Losing Barnes might upset some fans in Golden State. He's a high-character player who, by all accounts, works extremely hard.
But the truth is that the second-year forward hasn't shown the kind of instincts or growth many expected. Draymond Green is a much more useful, productive player at this stage, and Barnes struggles mightily in the create-your-own shot role into which head coach Mark Jackson has thrust him.
Plus, we know Jackson is in love with Green. He's been (rightfully) singing the gritty, intelligent forward's praises since last year.
Per David Mayo of MLive.com, Jackson said of Green: "A genius as far as basketball is concerned. A coach in the future, a winner, competes and is a no-nonsense guy that was a leader the day he walked into our locker room.”
There's no doubt that Henson would improve the Warriors dramatically in an area where they're weak. If the Bucks would consider taking back Barnes and a pick, the Dubs would jump at this deal.
Miami Heat Get: Brandon Rush
Utah Jazz Get: Jimmer Fredette and Hamady Ndiaye
Sacramento Kings Get: Joel Anthony
All right, here's why this three-way exchange makes sense: The Heat get their hands on a rangy shooter with a reputation as a great defender (before a torn ACL cost him the 2012-13 season) in Rush. He's doing nothing for the Jazz right now, but could be valuable to Miami as a backup option who could spare Dwyane Wade and Ray Allen.
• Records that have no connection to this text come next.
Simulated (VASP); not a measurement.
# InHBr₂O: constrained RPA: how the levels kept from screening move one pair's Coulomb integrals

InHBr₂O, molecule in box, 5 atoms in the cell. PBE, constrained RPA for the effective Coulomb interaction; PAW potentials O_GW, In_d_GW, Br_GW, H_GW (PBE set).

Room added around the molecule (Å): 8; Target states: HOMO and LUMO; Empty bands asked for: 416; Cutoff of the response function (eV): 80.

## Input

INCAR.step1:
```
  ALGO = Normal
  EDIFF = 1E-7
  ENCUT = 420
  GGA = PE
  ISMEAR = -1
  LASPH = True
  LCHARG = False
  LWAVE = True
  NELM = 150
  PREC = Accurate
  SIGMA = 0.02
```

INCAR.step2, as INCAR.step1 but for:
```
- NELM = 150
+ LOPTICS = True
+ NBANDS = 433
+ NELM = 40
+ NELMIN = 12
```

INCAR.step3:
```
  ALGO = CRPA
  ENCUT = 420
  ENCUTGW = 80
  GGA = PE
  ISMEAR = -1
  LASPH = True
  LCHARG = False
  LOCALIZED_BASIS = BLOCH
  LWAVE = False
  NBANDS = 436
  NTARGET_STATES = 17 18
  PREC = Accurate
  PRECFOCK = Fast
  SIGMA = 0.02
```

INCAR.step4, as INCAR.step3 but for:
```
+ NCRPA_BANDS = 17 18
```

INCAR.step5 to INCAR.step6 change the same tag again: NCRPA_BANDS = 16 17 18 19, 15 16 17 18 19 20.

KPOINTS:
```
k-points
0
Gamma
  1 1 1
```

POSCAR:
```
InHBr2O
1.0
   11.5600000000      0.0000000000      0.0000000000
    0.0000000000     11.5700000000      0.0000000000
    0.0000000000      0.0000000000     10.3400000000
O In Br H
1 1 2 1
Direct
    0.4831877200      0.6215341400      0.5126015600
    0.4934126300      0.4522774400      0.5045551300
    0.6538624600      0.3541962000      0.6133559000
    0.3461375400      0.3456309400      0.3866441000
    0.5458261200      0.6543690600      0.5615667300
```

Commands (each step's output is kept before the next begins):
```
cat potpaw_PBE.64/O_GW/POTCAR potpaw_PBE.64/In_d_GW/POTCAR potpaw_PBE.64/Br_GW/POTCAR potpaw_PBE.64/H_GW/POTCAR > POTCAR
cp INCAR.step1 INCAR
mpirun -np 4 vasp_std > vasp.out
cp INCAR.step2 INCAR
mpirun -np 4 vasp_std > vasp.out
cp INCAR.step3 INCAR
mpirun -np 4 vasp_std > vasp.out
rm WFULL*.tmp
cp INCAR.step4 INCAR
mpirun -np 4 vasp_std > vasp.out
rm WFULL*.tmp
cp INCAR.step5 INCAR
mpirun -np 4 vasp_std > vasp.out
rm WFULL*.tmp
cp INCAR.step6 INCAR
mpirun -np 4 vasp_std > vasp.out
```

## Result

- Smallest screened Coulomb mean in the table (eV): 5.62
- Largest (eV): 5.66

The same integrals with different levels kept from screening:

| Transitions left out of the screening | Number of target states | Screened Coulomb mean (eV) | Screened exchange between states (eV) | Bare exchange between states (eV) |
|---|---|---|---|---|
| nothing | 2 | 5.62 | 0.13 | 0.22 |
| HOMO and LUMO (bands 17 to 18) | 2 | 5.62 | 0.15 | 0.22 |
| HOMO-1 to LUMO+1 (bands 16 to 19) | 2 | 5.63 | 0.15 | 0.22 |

Remember, he shot 45 percent from three and played lights-out defense for the Warriors in 2011-12.
Utah gets Fredette, which would probably spur a state-wide holiday. BYU products tend to find a pretty good following in Salt Lake City. Ndiaye is nothing more than a throw-in to make the salaries match up, but he's seven feet tall and the Jazz have no reason not to take on yet another project at this stage in their rebuilding process.
For the Kings, this deal is all about interior defense. Head coach Mike Malone goes on a new tirade once every few days about Sacramento's lack of stopping power and while Anthony doesn't do much, he can definitely hold down the lane on D.
Miami has little use for him with Chris Andersen and Chris Bosh playing well. And with Greg Oden potentially helping out later this year, there's no real reason to have Anthony on the books through next season.
If Rush can't find his game in Miami, no big deal. The Heat will have at least picked up an expiring deal.
The San Antonio Spurs don't need much, and with just one player (Tiago Splitter) under contract for more than two years, it's not like they need to open up any long-term flexibility either.
But the Spurs also have a glut of talent at the point guard spot, which means they can spare Cory Joseph in exchange for another shooter to help space the floor. Tony Parker is as good as ever, and Patty Mills has firmly taken hold of the backup minutes by improving drastically over the offseason.
With Manu Ginobili also capable of running the offense, that leaves Joseph as the odd man out, which is a shame because the third-year guard from Texas can actually play. In fact, he'd immediately become the best healthy point guard on the Los Angeles Lakers.
L.A. would love to get its hands on a young, promising asset at the point, and if it only had to surrender one of its many wings to get the deal done, all the better. Pack your bags, Jodie Meeks; you're headed for a title run!
San Antonio loves to have as many shooters available as possible for its penetrate-and-pitch offense, and Meeks is a career 37 percent shooter from deep. This season, he's hitting better than 40 percent of his attempts from beyond the arc.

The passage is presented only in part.